Awesome
Assessment Study on ktrain Library for Text Processing
This reposistory contains fraction of software for thesis/skripsi with title "Assessment Study on ktrain Library for Text Processing"/"Studi Pengkajian Library ktrain untuk Area Text Processing". This thesis uses ktrain version 0.25.3 to 0.26.2, but all code on this repository tested with ktrain 0.28.3. Ktrain source code is available at https://github.com/amaiya/ktrain.
Environment
Hardware and system environment
- GNU/Linux OS based on Debian 11 Testing.
- Python 3.8.7
- 6C/12T CPU
- 16GB RAM
- GTX 1060 6GB
Library version
- You don't need to install all library if you only want to run specific notebook.

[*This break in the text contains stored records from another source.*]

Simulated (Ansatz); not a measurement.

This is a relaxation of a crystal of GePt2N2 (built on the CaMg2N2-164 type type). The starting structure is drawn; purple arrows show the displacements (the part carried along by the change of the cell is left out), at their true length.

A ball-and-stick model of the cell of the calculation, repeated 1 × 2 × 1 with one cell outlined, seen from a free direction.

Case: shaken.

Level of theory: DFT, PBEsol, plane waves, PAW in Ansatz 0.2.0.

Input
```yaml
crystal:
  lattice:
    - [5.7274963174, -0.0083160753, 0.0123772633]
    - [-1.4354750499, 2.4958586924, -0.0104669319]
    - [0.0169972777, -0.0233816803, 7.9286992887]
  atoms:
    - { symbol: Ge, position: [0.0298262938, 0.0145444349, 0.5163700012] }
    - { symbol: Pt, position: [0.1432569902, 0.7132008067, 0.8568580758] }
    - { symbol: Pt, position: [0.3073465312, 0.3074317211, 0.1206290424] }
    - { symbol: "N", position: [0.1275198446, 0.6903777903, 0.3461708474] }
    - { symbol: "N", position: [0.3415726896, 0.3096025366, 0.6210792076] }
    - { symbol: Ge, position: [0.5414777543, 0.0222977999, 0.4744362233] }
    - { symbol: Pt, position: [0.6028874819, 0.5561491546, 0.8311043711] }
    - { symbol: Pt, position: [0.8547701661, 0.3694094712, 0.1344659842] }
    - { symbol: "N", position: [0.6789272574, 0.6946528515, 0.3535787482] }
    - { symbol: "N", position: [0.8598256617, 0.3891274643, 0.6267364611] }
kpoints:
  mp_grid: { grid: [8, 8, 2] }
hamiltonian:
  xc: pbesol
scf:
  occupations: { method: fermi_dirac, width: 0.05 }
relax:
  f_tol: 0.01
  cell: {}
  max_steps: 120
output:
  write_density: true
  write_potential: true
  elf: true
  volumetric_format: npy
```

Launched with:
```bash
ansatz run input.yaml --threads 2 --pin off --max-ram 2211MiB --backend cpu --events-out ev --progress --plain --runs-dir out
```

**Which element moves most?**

- You'll need to install Jupyter Notebook/Lab by yourself.
- Using virtual environment (such as
venv
) is strongly recommended.
pip install \
ktrain==0.28.3 \
torch==1.8.1 \
tensorflow==2.7.0 \
transformers==4.10.3 \
https://github.com/amaiya/stellargraph/archive/refs/heads/no_tf_dep_082.zip \
https://github.com/amaiya/eli5/archive/refs/heads/tfkeras_0_10_1.zip \
bokeh==2.3.0 \
wikiextractor==3.0.6 \
beautifulsoup4==4.9.3 \
graphviz==0.18 \
torchviz==0.0.2
Directory overview
This repository is organized into three directories: 01_feature_demonstration, 02_study_cases and 03_miscellaneous. Each directory contains README file which give more detailed information.
01_feature_demonstration
This directory contain few Jupyter Notebook used to demonstrate feature on ktrain. Most notebook isn't included since it's similar with tutorial/example available on ktrain repository.
02_study_cases
This directory contain all Jupyter Notebook and script used for 3 study cases. The goal of these study cases to evaluate ktrain performance on real-life dataset. Different library and other research are used to evaluate ktrain performance. Tasks which used for study cases are,
- Zero Shot Classification
- Open Domain Question Answering
- Document Similarity
03_miscellaneous
This directory contain some Jupyter Notebook and script which are helpful during my thesis.